In May the fund rallied by 6.8% in GBP terms, with most of the gains coming from South Korea and Taiwan. Technology was the leading sector followed by Industrials, some of which have significant technology exposure.
One of the more underappreciated developments this year has been the dramatic reshaping of global equity market rankings. By sitting at the epicentre of the semiconductor supply chain, Taiwan and South Korea have rapidly climbed the global league table and have now overtaken both Canada and the UK in market capitalisation. Samsung Electronics has become the second Asian company (after TSMC) to cross the $1 trillion threshold and is now larger than the entire technology sector of the Eurostoxx. More broadly, out of the largest dozen companies globally, a quarter now come from the Emerging world with SK Hynix not far off joining the party.
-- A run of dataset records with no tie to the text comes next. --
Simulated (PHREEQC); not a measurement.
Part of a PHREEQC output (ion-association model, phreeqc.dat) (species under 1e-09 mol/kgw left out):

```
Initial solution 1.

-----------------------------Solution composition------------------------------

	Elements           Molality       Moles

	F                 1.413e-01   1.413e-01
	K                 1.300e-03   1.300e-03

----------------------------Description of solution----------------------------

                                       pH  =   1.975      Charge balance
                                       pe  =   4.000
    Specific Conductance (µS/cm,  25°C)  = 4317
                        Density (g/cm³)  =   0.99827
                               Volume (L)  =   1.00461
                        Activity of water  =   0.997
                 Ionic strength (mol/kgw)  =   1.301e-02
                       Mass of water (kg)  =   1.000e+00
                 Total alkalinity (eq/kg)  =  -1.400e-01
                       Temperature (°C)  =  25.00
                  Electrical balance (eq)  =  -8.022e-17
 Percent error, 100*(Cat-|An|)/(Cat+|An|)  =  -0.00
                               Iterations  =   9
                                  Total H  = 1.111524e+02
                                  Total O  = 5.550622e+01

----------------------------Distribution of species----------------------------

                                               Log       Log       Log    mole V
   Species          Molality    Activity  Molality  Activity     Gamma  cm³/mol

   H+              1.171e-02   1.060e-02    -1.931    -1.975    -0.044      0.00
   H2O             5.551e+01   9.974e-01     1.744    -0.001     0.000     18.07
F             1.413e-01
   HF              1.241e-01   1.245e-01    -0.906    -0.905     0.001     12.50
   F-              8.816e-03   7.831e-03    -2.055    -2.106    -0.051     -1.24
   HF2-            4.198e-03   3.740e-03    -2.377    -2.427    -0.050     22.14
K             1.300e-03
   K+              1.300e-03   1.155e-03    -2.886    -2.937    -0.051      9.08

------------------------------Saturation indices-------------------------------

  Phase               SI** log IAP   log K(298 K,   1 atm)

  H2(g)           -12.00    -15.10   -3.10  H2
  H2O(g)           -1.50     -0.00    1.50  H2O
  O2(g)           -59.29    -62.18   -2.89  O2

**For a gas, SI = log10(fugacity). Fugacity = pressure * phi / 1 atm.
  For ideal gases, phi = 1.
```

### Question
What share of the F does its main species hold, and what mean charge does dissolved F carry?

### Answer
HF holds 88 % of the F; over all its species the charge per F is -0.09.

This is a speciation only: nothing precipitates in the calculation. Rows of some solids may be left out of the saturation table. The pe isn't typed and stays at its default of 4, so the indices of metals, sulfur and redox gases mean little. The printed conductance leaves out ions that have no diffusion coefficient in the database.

Inevitably such moves have led to talk of ‘bubbles’, but unlike in previous examples this transition has been corroborated, and even led by earnings. Even more notable is that both suppliers and buyers are enjoying very high profit margins with Nvidia, TSMC, Samsung and Sk Hynix all reporting Q1 gross profit margins of between 60-80%, indicating strong pricing power across the upper end of the supply chain. The shift from training to inference, which now accounts for most of total AI compute demand, is a rising tide that is floating a broadening fleet of boats. Whilst there’s certainly areas with very frothy valuations, the irony is that it isn’t in the heavyweights.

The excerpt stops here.